Sweet - I'll put this thread in my collection!
At 12/31/07 10:52 PM, Jala-Fox wrote: Good help for the newbies
AKA me.
Ive been on FL for 6 month's now i i didnt have a clue what ADSR meant. WELL NOW I DO THANK'S TO YOU! <3<3
Over the following weeks: pulse width modulation waves, subtractive synthesis, filters, parameter modulation, low frequency oscillators, frequency modulation, amplitude modulation, ring modulation and much more.
oops. i meant adsr envelope. sorry to dig this back up haha. im linking another guy to it.
One of my favorite waveforms, and I've only seen this in Sylenth1 (but it might be in other synths, I don't know), is the trisaw. It's a triangle + saw hybrid. That + square = goodness!
remember dude and dudettes, squares are fat! and can easily screw up a good mix. use them on leads or eq them accordingly.
once you understand what those 4 sound like + a little filter knowhow you can pretty much make 70% of the synths you hear out there.

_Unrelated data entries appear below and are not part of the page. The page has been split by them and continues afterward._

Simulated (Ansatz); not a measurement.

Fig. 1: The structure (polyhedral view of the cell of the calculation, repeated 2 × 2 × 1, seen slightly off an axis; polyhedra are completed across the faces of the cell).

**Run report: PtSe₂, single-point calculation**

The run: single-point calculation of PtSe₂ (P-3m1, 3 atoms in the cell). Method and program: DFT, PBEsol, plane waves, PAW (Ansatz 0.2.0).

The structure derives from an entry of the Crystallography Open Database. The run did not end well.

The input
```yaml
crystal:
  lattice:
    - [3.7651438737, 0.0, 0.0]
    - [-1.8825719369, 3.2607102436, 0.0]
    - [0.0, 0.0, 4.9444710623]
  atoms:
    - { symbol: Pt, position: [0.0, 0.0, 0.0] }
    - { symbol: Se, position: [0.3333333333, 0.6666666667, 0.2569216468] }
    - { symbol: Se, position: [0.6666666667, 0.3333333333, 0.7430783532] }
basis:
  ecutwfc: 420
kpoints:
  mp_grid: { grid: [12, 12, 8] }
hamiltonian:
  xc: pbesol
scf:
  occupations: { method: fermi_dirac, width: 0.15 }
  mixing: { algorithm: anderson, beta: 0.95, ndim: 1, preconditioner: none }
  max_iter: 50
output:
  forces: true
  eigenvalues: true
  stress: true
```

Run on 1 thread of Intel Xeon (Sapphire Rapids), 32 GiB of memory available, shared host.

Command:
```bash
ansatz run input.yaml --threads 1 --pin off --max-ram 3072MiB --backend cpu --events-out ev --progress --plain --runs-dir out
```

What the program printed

At 7/14/09 05:51 PM, Darren-M wrote: remember dude and dudettes, squares are fat! and can easily screw up a good mix. use them on leads or eq them accordingly.
Since when?! It's all objective as to what you're doing. 8 bit is ALL squares (mostly) and that certainly doesn't "screw up the mix" LOLWUT?
yeah you are right it depends on what your dooing, but in alot of electro and D&B... well i guess more modern dtyles its easy to make a bass too fat and have it swallow up other stuff.